Grade Acceleration From a Kid’s Perspective

Grade Acceleration

I am currently an 8th grader who accelerated a grade by skipping half of my 7th grade and 8th grade years. How? That’s a complicated question, so let me start from the beginning.

The Start

My 6th grade year started and I was told it was going to be so much more difficult then elementary school. The middle school I was going to was the best academically in our district so I felt very confident entering the year that I would be challenged. Only a couple weeks in and I found out I was very wrong. The classes to me were all easy. I never studied, I never had homework, and I had straight A’s. My parents and I discussed the situation and together we decided we had to take action.

Soon enough we sat in a meeting room with my guidance counselor, my teachers, and the gifted services director talking about me. I sat there as they fought and fought just me wanting to be accelerated in language arts. The battle continued until finally they agreed to a “trial run”.  Instead of taking AC Reading, a trimester course, I took a trimester of 7th grade language arts.
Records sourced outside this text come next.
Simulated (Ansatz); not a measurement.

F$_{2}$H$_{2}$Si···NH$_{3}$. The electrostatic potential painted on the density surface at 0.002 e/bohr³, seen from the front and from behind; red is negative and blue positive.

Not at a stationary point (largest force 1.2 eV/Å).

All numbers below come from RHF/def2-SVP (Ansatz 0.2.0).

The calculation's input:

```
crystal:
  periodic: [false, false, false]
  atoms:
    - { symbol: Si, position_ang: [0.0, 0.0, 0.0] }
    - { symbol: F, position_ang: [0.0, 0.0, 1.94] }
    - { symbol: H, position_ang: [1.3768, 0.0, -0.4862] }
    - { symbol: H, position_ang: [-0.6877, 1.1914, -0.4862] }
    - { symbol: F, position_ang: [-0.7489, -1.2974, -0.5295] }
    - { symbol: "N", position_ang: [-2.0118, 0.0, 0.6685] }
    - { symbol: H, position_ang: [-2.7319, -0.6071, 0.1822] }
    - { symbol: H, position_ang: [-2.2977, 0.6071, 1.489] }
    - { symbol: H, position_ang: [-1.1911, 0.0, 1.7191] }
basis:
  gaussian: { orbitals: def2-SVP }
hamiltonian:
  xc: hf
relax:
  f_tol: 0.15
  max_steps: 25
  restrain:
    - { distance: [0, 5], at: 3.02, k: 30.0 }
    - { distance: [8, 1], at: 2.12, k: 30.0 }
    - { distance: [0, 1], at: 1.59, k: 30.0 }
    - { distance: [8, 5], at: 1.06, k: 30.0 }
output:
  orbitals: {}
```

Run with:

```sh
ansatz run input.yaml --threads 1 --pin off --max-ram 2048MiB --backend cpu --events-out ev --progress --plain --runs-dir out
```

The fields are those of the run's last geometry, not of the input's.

Walking into the classroom I was already more comfortable then in any of my other classes. I excelled in the class even though they weren’t even grading any of my work. Classmates complimented me and the teacher seemed to be impressed. Even with this little bit of the day I enjoyed, the environment at the school was not at all what I needed so we decided to move to another school over winter break.

The New School

Luckily for me, most of my friends from elementary went to this new school so it was a pretty good start already. My classes still weren’t enough for me but my 7th grade language arts class was amazing. Soon enough the trimester was near its end and so again we sat down and discussed what we were going to do next. My teachers at the new school were very supportive of me, including the COGed teacher. At the end of the meeting we had decided to move me into a 7th grade language arts class for the remainder of the year.

The Next Year

Going into my 7th grade year I had an extremely modified schedule. I was taking 8th grade math, language arts, and social studies as well as 7th grade social studies and science. In my language arts class there were 3 other people who had also accelerated themselves in language arts. I figured this year was going to be much harder since I was going to be taking so many 8th grade classes, but again, I was mistaken.

After about 2 months I was bored out of my mind in my 7th grade classes and I still had straight A’s. My 8th grade classes weren’t as difficult as I thought but they were more intriguing and exciting compared to my 7th grade ones. Again we went to the gifted services director, this time with a new goal.

The (kind of) Fight for Grade Acceleration

I began to talk to all of my teachers about it and they all thought that I would succeed in 8th grade. After a lot of thinking I decided to tell my parents that I wanted to accelerate into 8th grade. I told them how unhappy I was and how my 7th grade classes were boring and too easy. Quickly they saw that I needed more and together we had another meeting with the gifted services director and my guidance counselor.

They had already talked to my teachers so I went in to the meeting ready for a fight and finding nothing. Surprised but definitely agreeing with it they told me that I would be transitioned into 8th grade after winter break.

The Aftermath

I am now taking an online algebra 1 course and I am fully accelerated into 8th grade. My schedule is very unique, but it works. Now I am happier, my classes are intriguing, my peers are more mature, and overall everything is better. I was able to finish my 7th grade basketball team as a 7th grader but I will have to try out for the 8th grade softball team. I’ll get into the sports aspect of everything in another post.

Being an 8th grader makes me feel more complete as a person. I fit in better with my peers, my classes are better, and overall it makes me happier. If you’re a kid going through a similar situation like this, talk to someone about it. As a parent just be aware of your kid’s academic, social, and especially emotional status.  Accelerating  isn’t just about having good grades. You have to be able to act like an older student and most importantly, you have to be happy. Trust me, my emotions and my social life were pretty big factors too.

Don’t be afraid to ask to do something, the worst someone can say to you is no!

One thought on “Grade Acceleration From a Kid’s Perspective

  1. Very well said, Autumn! Kids feeling the same will connect with your post. Hopefully any parent out there whose child his going through the same feelings will have a better understanding of how their child feels.